The hon. Gentleman’s smokescreen is gone. He is left with no target, no funding and no credibility. I would be happy to take criticism on child poverty from people who have a record on combating child poverty and who are committed to the target. But I will not accept their crocodile tears on an issue that they will not even commit themselves to. He has not even got the generosity to acknowledge that 600,000 people have been lifted out of poverty, and he has not got the honesty to admit why we had to act. We had to act because child poverty doubled under the Conservative Government and was the highest in Europe.

If we had just continued the spending policies of the Tories but uprated them, there would be an extra 1.7 million children in poverty today. We would not be talking about halving and eradicating child poverty; we would be talking about doubling it. That is exactly the record that we would have if the Conservatives had continued in power. The 2010 target was deliberately tough. It was never going to be easy to get so far, but as I said, the Budget makes real progress. We will do everything that we can to meet our 2010 target.
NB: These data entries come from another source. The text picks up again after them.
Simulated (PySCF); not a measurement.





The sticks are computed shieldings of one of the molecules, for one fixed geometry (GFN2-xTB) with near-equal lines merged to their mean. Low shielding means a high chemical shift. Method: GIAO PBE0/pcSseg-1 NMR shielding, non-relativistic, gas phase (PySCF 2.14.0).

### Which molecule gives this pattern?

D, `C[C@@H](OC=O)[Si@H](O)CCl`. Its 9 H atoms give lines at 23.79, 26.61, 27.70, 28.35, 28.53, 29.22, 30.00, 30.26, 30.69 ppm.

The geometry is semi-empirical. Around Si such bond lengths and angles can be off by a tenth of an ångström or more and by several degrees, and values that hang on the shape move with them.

We are aiming high, and we are making the choices stark. Which do we prefer: a Government who set a very tough target and invest again and again to get there, or a Government who only pretend to care about child poverty because their leader’s spin doctors tell them that they have to do so; a Labour Chancellor or the hon. Member for Tatton—confused, contradictory and a threat to the economy? I know which is better for the country, and I know which is better for the children of this country.

1.27 pm

Danny Alexander (Inverness, Nairn, Badenoch and Strathspey) (LD): I would say that it is a pleasure to follow the Secretary of State for Work and Pensions and, indeed, the shadow Chancellor, but the debate so far has been an embarrassment. The shadow Chancellor had nothing at all to say, and the Secretary of State had almost nothing to say about his own budget. It is no wonder that people outside the House are so disillusioned with politics when they listen to the sort of contribution that we have heard from the first two speakers, who had nothing to say about the changes made in the Budget. Perhaps it was good knockabout stuff—or perhaps weak knockabout stuff—but it did not address the real issues of the Budget and how it affects people in this country today.